Volunteers make reading fun

By Suzanne Roig
Advertiser Staff Writer

Armed with a picture book and a blue apron, 17-year-old Melvin Mariano held the rapt attention of 20 Kapalama Elementary School second-graders.

Melvin Mariano, 17, a member of the 4-H Read to Me project, gets his Kapalama Elementary second-grade audience involved in his reading of "Duck on a Bike" by wearing an illustrated apron that follows the storyline and holds their interest.

Bruce Asato • The Honolulu Advertiser

Without a wiggle or a twitch, the students watched as Mariano, a Farrington High School junior, read from "Duck on a Bike." He moved characters around his apron to illustrate the story, a technique he learned in the 4-H Read to Me project. Afterward, Mariano and 16-year-old Jaedee-Kae Vergara read together from "There was an Old Lady Who Swallowed a Fly."
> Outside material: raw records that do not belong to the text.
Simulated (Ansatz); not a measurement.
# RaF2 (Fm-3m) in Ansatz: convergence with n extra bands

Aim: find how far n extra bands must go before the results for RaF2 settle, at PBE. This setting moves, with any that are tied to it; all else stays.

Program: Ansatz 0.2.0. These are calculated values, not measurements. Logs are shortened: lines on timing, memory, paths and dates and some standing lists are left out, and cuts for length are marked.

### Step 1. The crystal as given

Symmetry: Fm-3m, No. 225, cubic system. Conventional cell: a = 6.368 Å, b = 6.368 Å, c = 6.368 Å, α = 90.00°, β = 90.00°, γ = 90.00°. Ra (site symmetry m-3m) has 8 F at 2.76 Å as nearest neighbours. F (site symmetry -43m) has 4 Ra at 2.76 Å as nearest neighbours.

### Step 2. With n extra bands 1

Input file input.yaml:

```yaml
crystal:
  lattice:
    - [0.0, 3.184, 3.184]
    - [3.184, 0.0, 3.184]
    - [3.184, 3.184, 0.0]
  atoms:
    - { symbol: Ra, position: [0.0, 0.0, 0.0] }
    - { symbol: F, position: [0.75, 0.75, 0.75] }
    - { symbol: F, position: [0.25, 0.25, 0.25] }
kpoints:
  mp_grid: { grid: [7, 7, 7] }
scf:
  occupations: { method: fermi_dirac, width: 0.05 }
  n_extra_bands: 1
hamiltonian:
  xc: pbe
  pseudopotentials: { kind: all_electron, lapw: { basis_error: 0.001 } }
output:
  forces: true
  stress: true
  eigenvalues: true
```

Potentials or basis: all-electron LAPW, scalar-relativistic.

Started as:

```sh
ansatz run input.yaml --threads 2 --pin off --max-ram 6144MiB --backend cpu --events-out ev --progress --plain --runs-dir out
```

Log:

The 4-H is known for its programs that teach students about livestock, crops and forestry, but six years ago the organization moved into Hawai'i's urban landscape with the Read to Me project, which uses student volunteers to read to younger children as a way to promote literacy. Educators say that's important in a state where nearly six out of 10 students failed to meet the state standard in reading last year.

On average, about 400 teens participate in the Read to Me program each year, and they read to about 10,000 youngsters.

Now the program has branched out, thanks to a bunch of students from Manchester (N.H.) High School WEST, who came to Hawai'i recently to learn about history and geography and ended up taking Read to Me back to their inner-city community.

"The plan is for the kids to go into the local schools here and bring a bit of Hawaiian culture back to the Manchester schools," said Kevin Maes, the Manchester High School WEST special-education teacher who coordinated the activity. "The books they chose were Hawaiian stories."

The program has proved its worth in Hawai'i, both in providing reading role models for young students and a chance for the volunteers to perform community service.

To participate

The Read to Me program is trying to expand to other youth groups, such as Scout troops, church groups and school service clubs. Volunteers must be between ages 11 and 17.

Youth groups interested in taking part should contact Claire Nakatsuka at 956-7196 or e-mail at readtome@ctahr.hawaii.edu.

"Reading aloud is very important for young children," said Stephanie Nishihama, a Farrington High School teacher who incorporates Read to Me in her early childhood education classes. "You want children to enjoy the love of reading."

The program works like this: A youth group will contact the 4-H organizer to learn the program and to receive the apron-making materials. Student volunteers choose a storybook they will enjoy reading aloud, make an apron to illustrate the book and then line up a class to read to.

They must read to at least 25 students and write a summary of their experience.

The apron is one of the program's keys to success, said Tyson Yamada, a 4-H member for three years who teaches others the Read to Me program.

"All you have to do is show the new volunteers the apron and they're sold," said Kyle Sombero, an Iolani senior and Read to Me volunteer.

"The apron stories bring books to life, they enhance the book," Nishihama said. "And with our high-school students, it brings out their own creativity and desire to instill the love of reading."

That's how it was with Vergara, a junior at Farrington. As a student at the school's family and consumer-science class, she was required to participate in the program.

Vergara took her plain blue apron and painted a lavender and gray troll to illustrate her story, "Sideways Stories from Wayside School," in which a mean teacher turns students into apples. When she read the story to students at Kapalama Elementary — her first time reading to a class — she incorporated their names into the story.

"I had read this story when I was in elementary school," said Vergara, who wants to be a teacher. "The students really like it when I include their names in the story."

Mariano helped Vergara illustrate her story with plastic red apples, and the students chuckled and looked at each other as their names were read.

Mariano said the way to get kids interested in stories is to make them interesting. He makes his voice rich and deep with excitement and anticipation as he reads his story to the students.

He said he wants the students to understand the moral to his story: People should do the things they want to even at the risk of being ridiculed.

Like the duck in the story who rides a bicycle around the farm at the risk of being teased by all the other farm animals who say he can't, Mariano isn't embarrassed to read kids stories with emotion and gestures. He sees it all as part of training toward becoming a teacher.

"I find it very fun to work with kids," Mariano said. "I like it when I see them smile."